There’s a technique in improvisational comedy called the “Yes And.” The “Yes And” is a principle that states that if two people are in a sketch, each line they create should build the sketch up, not block its progress. Here’s how Wikipedia defines it:
“In order for an improvised scene to be successful, the improvisers involved must work together responsively to define the parameters and action of the scene, in a process of co-creation. With each spoken word or action in the scene, an improviser makes an offer, meaning that he or she defines some element of the reality of the scene. This might include giving another character a name, identifying a relationship, location, or using mime to define the physical environment. These activities are also known as endowment. It is the responsibility of the other improvisers to accept the offers that their fellow performers make; to not do so is known as blocking, negation, or denial, which usually prevents the scene from developing. Some performers may deliberately block (or otherwise break out of character) for comedic effect—this is known as gagging – but this generally prevents the scene from advancing and is frowned upon by many improvisers. Accepting an offer is usually accompanied by adding a new offer, often building on the earlier one; this is a process improvisers refer to as ”Yes, And…” and is considered the cornerstone of improvisational technique. Every new piece of information added helps the improvisers to refine their characters and progress the action of the scene.”

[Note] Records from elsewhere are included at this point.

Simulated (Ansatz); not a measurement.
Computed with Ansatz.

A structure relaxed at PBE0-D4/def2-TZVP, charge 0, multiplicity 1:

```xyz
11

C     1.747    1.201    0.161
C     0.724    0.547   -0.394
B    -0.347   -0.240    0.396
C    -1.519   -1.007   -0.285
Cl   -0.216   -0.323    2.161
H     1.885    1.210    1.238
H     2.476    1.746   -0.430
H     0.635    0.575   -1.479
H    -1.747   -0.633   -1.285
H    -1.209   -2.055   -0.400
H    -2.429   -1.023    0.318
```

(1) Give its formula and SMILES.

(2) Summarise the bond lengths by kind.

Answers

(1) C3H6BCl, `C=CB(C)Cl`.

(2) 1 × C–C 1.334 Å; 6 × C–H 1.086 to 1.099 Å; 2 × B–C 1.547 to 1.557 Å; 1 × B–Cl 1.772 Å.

And there’s a similarly familiar concept in brainstorming that states that “There are no bad ideas.”
Social media is neither of these things, and we who work and think about it do ourselves a disservice when we pretend otherwise.
At this point, you’re likely asking “What in God’s name are you talking about, LeDrew?” Fair enough. There have been enough incidents in within earshot of me recently where criticism is construed as insult very quickly. There was the Gini Dietrich-G+ contretemps. Then there was the Neicole Crepeau-Copyblogger kerfuffle. Now there’s the Olivier Blanchard-Social Media Club
shitstorm, er, foofaraw. I could go on a lot longer, but you get the idea. I’ve heard it said that some of my book reviews here and on For Immediate Release have raised hackles (although I’ve never been contacted by anyone about them to complain.)
I am partial to the idea of debate. In fact, I love it. My partner and I met at a debating society meeting in university. She claims that the relationship won’t end until one of us acknowledges defeat. She could be right.
But I am getting the feeling that debate, criticism, and argument are becoming the “fights that dare not speak their name” in the world of social media. And that feeling was strong enough that I horned in on a BlogTalkRadio show hosted by Joe Hackman and featuring the aforementioned Gini and all-round pot-stirrer Danny Brown last week called “If you’re not making enemies, are you really doing it wrong?” to blather about debate for a while, until everyone got bored of me.
What does all this come down to? What am I saying? Here’s my manifesto:
- You are not your ideas. If people criticize your blog post, program, sales offering, etc. — they aren’t by definition criticizing you.
- If your ideas are challenged, don’t shut down the challenger, and if you are the lucky person who has fans and supporters, police them.
- If your ideas are so delicate and filigreed that the merest critique will cause them to crumple into a 52 pickup… maybe you need to have some better ideas.
If we’re going to tell ourselves — let alone our employers or our clients — that social media is robust, that it makes sense, that it’s worth going into, we bloody well better be able to defend our ideas amongst ourselves. Because if we can’t convince our comrades in arms, how are we going to convince the CAs, the lawyers, and the CEOs?
There might not be any bad ideas in a brainstorm. But there are in real life. And we need to do to put those bad ideas out of our misery. We need strong ideas. Weak ones won’t even support… a house of cards.